The Bill forms part of the Government's response to Philip Hampton’s report on reducing administrative burdens and Richard Macrory’s report on making sanctions more effective. The Bill has, therefore, been planned for some time, with a detailed consultation on a draft Regulatory, Enforcement and Sanctions Bill having been undertaken earlier this year.

The Bill has four separate but linked parts:

Local Better Regulation Office

Part 1 of the Bill seeks to establish a Local Better Regulation Office (LBRO) to "promote greater consistency amongst local authorities, and between them and central government, helping them work together to keep the burdens of regulation on compliant businesses to a minimum." The LBRO aims to address one of the areas for improvement identified by the Hampton Review; notably the lack of national co–ordination between Government departments and local regulators and a lack of consistency in risk assessment and enforcement between local authorities.

A non-statutory Local Better Regulation Office was established in May 2007. The Bill will re-establish it as a statutory corporation and the existing LBRO will be dissolved.

The proposed LBRO's key functions, will be:

  • issuing guidance to local authorities in respect of regulatory services and, where necessary, ensuring that local authorities comply with this guidance;
  • providing advice to Government on enforcement and regulatory issues associated with local authorities;
  • reviewing and revising a list of national enforcement priorities for local authority regulatory services;
  • encouraging best practice, and innovative approaches to the provision of local authority regulatory services, including through the provision of financial support and assistance; and
  • Improving the coordination and consistency of regulatory functions and enforcement for businesses that operate across local authority boundaries.

Co–ordination of regulatory enforcement

Part 2 of the Bill establishes a statutory primary authority partnership scheme across the UK for businesses and other regulated organisations that operate across local authority boundaries. The LBRO will be responsible for the administration of the scheme.

The scheme will see local authorities register as a "Primary Authority" with responsibility for a particular business or organisation under a primary authority partnership. A Primary Authority will then be responsible for giving advice and guidance to its partner business or organisations and is also responsible for giving advice and guidance to other local authorities about how they should exercise that function in relation to that partner business.

Civil sanctions

Part 3 of the Bill sets out a range of new administrative sanctions that will be available to regulators to ensure that they are able to address non-compliance in a manner that is "transparent, flexible, and proportionate to the offence."
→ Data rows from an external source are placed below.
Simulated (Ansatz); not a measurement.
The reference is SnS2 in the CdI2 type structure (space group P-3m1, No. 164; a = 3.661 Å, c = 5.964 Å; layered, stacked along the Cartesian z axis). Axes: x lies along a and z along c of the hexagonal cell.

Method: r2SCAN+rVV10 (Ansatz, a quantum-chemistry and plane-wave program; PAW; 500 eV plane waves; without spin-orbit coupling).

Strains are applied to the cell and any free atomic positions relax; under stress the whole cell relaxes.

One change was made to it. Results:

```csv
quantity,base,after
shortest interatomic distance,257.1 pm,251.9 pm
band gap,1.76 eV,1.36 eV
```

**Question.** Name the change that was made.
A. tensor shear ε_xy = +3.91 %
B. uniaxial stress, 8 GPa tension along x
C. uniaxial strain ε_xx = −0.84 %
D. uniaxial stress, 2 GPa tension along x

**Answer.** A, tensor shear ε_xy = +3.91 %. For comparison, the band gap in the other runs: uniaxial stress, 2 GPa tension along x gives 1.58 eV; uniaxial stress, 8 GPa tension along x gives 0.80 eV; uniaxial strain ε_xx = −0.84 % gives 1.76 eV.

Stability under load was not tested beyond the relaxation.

The four new civil sanctions provided for under the Bill are:

- Fixed monetary penalty (FMP) notices – which will allow regulators to impose a monetary penalty of a fixed amount;

- Discretionary requirements – which allow regulators to impose any one or more of the following:

  • Compliance notices – which require a non-compliant business to undertake certain actions to bring themselves back into compliance;
  • Restoration notices – which require a person to undertake certain actions to restore the position, as far as possible, to the way it would have been had regulatory non-compliance not occurred;
  • Stop notices – where a regulator requires a business to cease carrying on any activity described in the notice until that business is in compliance with the relevant requirements; and
  • Enforcement undertakings – would enable a business to give an undertaking to a regulator to take one or more corrective actions set out in the undertaking where a regulator that suspects that a business has committed an offence. A regulator is not, however, obligated to accept enforcement undertakings in any particular case.

- The proposals in Part 3 are aimed at implementing the recommendations in Professor Richard Macrory's 2006 report: Regulatory Justice: Making Sanctions Effective.

Regulatory burdens

Finally, Part 4 of the Bill creates a new Ministerial power to impose a duty on regulators to review the burdens they impose with a view to reducing those burdens that are unnecessary or disproportionate, and to report on progress annually.

The Bill received its second reading on 28 November 2007 and will now proceed to the Committee stages.